# A Configurable Framework for Investigating Workload Execution

Eric Matthews<sup>1</sup>, Lesley Shannon<sup>1</sup>, Alexandra Fedorova<sup>2</sup>

School of Engineering Science<sup>1</sup>, School of Computing Science<sup>2</sup>, Simon Fraser University 8888 University Drive, Burnaby, BC Canada V5A 1S6 {ematthew,lshannon,fedorova}@sfu.ca

*Abstract*—Processor systems contain a limited number of hardware counters that provide some visibility for certain types of interactions, but do not support sophisticated analysis due to limited resources. By contrast, system software simulators provide multidimensional runtime data, but slowdown application execution, often resulting in an inaccurate picture of hardware/software interactions. The ideal solution to this problem is to create a dedicated hardware unit to "watch" the processor for these types of behaviours. In this paper, we present a hardware framework that leverages an FPGA's reconfigurable fabric to investigate of workload execution behaviours on processors using a hArdware-Based Analyzer for the Characterization of User Software (ABACUS). ABACUS is currently able to interface with the LEON3 processor using 1367 FFs, 1504 LUTs and 1 Block RAM on a Virtex 2Pro running at 144MHz.

# I. INTRODUCTION

As processor systems grow more complex, understanding workload performance characteristics becomes increasingly difficult. To obtain information on the run-time behaviour of threads, visibility into the processor's architecture is needed to monitor workload interactions. However, the greatest benefactors of this type of information are software designers of high performance applications (e.g. games). Due to performance and complexity issues, most simulators choose to focus on a particular level in the system hierarchy. Any simulator implemented in software that does provide this combined level of visibility will likely run much slower, a drawback when trying to understand thread interactions to improve software execution. Thus, a better way to gain the desired visibility into these types of behaviours is to create additional hardware to "watch" the processor for these types of behaviours.

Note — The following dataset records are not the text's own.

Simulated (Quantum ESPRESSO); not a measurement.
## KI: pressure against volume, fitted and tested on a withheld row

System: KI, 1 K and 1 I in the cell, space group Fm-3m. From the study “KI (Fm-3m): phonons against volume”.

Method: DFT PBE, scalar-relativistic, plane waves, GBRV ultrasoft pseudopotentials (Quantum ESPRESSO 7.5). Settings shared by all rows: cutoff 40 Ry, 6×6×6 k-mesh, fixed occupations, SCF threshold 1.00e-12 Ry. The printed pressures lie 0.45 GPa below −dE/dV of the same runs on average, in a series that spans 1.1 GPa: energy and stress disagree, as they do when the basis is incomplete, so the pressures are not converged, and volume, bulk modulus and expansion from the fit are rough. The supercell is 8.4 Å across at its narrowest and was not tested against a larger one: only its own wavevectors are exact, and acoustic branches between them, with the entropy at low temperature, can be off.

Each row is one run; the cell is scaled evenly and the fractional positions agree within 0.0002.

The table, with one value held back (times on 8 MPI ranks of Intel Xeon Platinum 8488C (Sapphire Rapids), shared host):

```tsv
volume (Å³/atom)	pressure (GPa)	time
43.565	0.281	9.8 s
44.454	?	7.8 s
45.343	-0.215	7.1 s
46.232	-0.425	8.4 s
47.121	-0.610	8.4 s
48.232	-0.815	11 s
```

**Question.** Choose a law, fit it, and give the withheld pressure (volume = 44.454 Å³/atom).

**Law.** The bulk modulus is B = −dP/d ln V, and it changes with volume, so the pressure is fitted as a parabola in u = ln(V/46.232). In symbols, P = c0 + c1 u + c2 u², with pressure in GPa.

In this paper, we present a hardware framework for the investigation of workload execution behaviour on a processor using a FPGA called the hArdware-Based Analyzer for the Characterization of User Software (ABACUS). ABACUS is a generic, configurable analyzer that allows designers to create and instantiate new profiling units to monitor specific behaviours to better understand thread interactions during execution and how this impacts performance. ABACUS is connected to the processor by only the minimal set of signals needed to collect the desired metrics; all profiling units are memory mapped so that users can change their configuration at run time to analyze the workload. This information can be used to improve the performance of software workload execution. The specific contributions of this paper include:

- Examples of possible profiling units; and
- A set of experimental data demonstrating that ABACUS can be used to obtain the same types of results as Simics [1], a popular software simulator for researchers.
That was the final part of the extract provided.